University of Maryland Extension

Apprentice Gardens

Begun in 1998 as a demonstration garden, in 2001 the Apprentice Garden became a hands-on educational program to teach families about organic vegetable gardening in an environmentally safe and sustainable manner.

Eight families, including one or more children of any age, participate in the season-long program to learn garden planning, planting methods, weeding and watering strategies, harvesting, and garden closing procedures.
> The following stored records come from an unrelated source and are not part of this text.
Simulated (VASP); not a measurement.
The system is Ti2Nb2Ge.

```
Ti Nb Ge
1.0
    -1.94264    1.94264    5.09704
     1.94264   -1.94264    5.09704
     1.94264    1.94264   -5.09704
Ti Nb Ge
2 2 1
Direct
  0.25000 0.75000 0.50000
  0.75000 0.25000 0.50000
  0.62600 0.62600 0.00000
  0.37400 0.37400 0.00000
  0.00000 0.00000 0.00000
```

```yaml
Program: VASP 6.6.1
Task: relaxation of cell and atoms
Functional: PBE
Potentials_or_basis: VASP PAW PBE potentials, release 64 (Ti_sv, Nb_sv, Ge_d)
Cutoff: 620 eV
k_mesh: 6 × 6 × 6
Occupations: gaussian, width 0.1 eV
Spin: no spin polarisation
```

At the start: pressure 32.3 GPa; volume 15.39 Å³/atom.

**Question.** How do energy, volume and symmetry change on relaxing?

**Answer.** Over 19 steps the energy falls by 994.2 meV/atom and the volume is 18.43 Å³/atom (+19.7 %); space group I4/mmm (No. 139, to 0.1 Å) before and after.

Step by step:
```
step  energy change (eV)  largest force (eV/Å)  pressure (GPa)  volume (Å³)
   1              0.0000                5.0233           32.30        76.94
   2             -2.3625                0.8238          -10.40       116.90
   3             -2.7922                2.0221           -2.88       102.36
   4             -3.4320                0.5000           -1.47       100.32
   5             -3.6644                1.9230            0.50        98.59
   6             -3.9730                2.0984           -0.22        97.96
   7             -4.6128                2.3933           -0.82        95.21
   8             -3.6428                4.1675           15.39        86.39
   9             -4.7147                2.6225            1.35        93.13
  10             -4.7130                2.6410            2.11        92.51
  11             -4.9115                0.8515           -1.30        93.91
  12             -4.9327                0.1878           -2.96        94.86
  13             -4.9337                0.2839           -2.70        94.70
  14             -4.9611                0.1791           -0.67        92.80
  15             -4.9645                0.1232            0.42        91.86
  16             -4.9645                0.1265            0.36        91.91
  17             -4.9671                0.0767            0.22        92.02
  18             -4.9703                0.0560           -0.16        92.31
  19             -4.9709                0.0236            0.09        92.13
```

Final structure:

Please be aware that there is no shade in the garden area so a hat and water bottle arerecommended. Restroom facilities are near-by. The Apprentice Garden is reached via unpaved road surfaces which may be carefully navigated by a wheelchair.Families plant and maintain their individually assigned family plot, and all common areas, with the assistance of master gardeners. The project meets weekly from 6:30 pm to dusk from the first of April through September. Project participants are recruited through word-of-mouth and from families on the waitlist for community garden spaces at Kinder Farm Park.

Directions

The Apprentice Garden is located in Kinder Farm Park at 1001 Kinder Farm Park Road, Millersville, Maryland between Benfield Road and East-West Boulevard on Jumpers Hole Road.

When you enter the park from Jumpers Hole Road, proceed straight, past the gatehouse and continue to the Visitor’s Center parking area located on the left. The Community Gardens are found directly across from the parking lot, on the right. The Apprentice Garden is the first garden through the gates to the Kinder Farm community garden plots.

Restoring a Depression Era Farm
The Kinder Family, for whom the park is named, farmed what grew from the original 41 acres in 1898 to approximately 1,100 acres in 1940. The farm started exclusively as a truck farm, but after World War II the farm focused on cattle production.

At about this time, the Kinders began selling parcels of land for residential sites. In 1979, a 288-acre parcel was sold to Anne Arundel County (AA Co), which became the public Kinder Farm Park it is today. The park is designed to represent a typical working farm in Maryland during the 1930s depression era. The park not only contains the community gardens, but also houses farms animals raised by Anne Arundel County 4-H members, a blacksmith shop manned by guild members, a sawmill club whose members cut wood and make wooden products used at the park and elsewhere, and an antique tractor club.